Wednesday, May 06, 2015 4:32 PM
Good work, I guess. I too was hoping for impressions. Looking to do a similar sleeper suspension build on my 8th gen SOHC Civic. Shame they don't let you go bigger on wheels. 225/45R17 is about perfect for cars of this weight and horsepower.
Per Schroeder
Per Schroederlink
Thursday, May 07, 2015 6:07 AM
I've added some impressions to the seventh page of the article--but am reserving final thought until I've done more than a few spins around a Piggly Wiggly parking lot--I'm waiting for autocross impressions as just casual corners here and there aren't telling me much.

I can certainly use a 225/45R17--but I'm interested in lowering the top speed of second gear from 65mph to just under 60mph, and the shorter 225/45R16 will do just that, as well as lowering the car.
Tuesday, June 09, 2015 11:34 AM
Doing a very similar build on my 12 Focus NA for STF. Curious to see what you do for coilovers when the time comes. I'm not sure if I want to go with something decent and cheap like K Sport or BC, or shell out the big bucks for the KWs... Any thoughts? I do use mine as DD as well.

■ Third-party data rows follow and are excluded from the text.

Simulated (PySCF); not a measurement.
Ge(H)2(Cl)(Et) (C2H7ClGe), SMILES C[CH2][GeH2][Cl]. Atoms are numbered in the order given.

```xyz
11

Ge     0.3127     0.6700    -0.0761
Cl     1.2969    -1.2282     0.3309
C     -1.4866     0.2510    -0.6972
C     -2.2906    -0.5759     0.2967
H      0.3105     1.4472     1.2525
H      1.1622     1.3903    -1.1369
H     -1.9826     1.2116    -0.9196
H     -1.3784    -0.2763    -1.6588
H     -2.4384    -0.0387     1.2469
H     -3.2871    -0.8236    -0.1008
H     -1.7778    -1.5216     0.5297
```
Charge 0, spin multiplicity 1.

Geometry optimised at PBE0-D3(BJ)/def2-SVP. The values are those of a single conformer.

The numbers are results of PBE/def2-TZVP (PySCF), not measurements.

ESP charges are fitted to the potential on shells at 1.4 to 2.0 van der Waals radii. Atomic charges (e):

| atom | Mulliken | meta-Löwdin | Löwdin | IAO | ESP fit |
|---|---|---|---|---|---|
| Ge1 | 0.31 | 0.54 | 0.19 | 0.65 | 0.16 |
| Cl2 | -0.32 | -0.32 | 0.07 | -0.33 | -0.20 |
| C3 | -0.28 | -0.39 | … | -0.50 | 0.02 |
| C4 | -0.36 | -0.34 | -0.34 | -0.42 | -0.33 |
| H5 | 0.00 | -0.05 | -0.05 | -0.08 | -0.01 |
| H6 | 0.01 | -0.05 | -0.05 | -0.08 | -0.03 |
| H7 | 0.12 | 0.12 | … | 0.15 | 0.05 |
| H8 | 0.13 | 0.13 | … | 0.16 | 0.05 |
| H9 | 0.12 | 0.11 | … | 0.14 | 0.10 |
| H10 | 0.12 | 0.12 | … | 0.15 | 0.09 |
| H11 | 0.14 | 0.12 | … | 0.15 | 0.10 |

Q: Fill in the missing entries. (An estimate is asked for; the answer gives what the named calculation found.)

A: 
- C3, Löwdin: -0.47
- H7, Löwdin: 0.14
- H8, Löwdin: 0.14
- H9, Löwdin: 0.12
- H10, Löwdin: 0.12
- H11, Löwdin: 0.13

I actually saw your car this sunday in toledo. You beat me by 3 1/2 seconds or something...ha

Additionally, I am a novice so I'm not too concerned with times quite yet since you obviously know what you're doing lol. Idk how much you like to give away your secrets, but I was wondering if I could get some advice for where to go with my build. Trust me, I know I need to become a better driver first, but I am always upgrading my car because it's what I love to do. I just wanna make sure I'm headed in the right direction at least.

Great series though. Definitely following.
Monday, July 06, 2015 6:07 PM
Mr Shroeder, when you estimated the rear sway bar rate at the wheel as being 50% of your calculated rate, this was based on the link being attached half way out on the control arm (lever arm). Consider the bar bolted down with the bushing/brackets on a test bench, pinned at one end and loaded at the opposite end. This is the confiuration of your calculated "bench rate". Say it tested at 400 lb/in. Now mount the actual lower control arm at the load end, with the endlink attached half way out. It only takes 1/2 the force at the ball joint to load the bar end at 400 lbs, with 1 " deflection there. But the ball joint has moved up 2", so the rate at the wheel is 200 lbs / 2" = 100 lb/in. This is the Motion Ratio (MR) effect. The rate at the wheel is the bar end rate x MR^2 .

But this calculated bar rate assumes a bench test condition (Fred Puhn developed that formula), which reflects just one wheel rising up alone, as if that wheel ran over a brick. When you talk about a steady cornering condition, the bar bench rate must be doubled. If it just took 400 lbs to raise one end 1", it would take an additional 400 lbs to push the other "pinned" end down 1", so you get 800 lb/in in roll for the bar rate.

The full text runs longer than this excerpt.